“The top of the agenda for me will be education, resources, infrastructure, the things that will help Texans cope with the tremendous growth we’re seeing in this state, Texas House Speaker Joe Straus told reporters last week in response to other leaders’ declared priorities.
Final Adequate Yearly Progress ratings were posted to the Texas Education Agency website on Wednesday, but not without objections from more than 100 school districts that petitioned all the way to the Texas Supreme Court to quash the release of the federal accountability ratings. The ISDs’ contention is the state’s education code authorizes one but not both systems, and that the TEA has adopted standards without input from school districts.
Texas school districts continue to fall behind the rising requirements of the No Child Left Behind Act, which requires 100 percent proficiency by 2014. Three out of four Texas districts and half of all campuses failed to meet adequate yearly progress.

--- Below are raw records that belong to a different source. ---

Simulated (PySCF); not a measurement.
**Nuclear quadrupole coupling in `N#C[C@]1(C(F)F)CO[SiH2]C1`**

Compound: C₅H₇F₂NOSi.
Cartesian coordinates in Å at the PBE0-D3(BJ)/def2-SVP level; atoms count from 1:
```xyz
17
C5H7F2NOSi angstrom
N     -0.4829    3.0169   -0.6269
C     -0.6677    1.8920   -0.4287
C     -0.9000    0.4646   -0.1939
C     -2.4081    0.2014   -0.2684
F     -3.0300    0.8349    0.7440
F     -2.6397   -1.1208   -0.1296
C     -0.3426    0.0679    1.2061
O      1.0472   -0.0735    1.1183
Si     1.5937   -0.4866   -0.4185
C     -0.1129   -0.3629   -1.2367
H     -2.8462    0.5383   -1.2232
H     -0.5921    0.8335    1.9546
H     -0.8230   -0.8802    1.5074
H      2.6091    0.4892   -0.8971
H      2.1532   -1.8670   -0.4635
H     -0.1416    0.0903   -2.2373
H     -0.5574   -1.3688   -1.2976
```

The debate over student testing continues across the country. A new report found that the United States spends nearly $2 billion on standardized test preparation. Business interests, including the Texas Association of Business, which had expressed opposition to any significant changes to STAAR exams or graduation requirements recently have indicated a willingness to consider changes during the upcoming Legislative Session. Parents who oppose high stakes testing are growing louder in their protests. However, during the state education finance trial, TEA administrators said that STAAR tests were not too difficult and that college-readiness should be considered as part of any passing grade.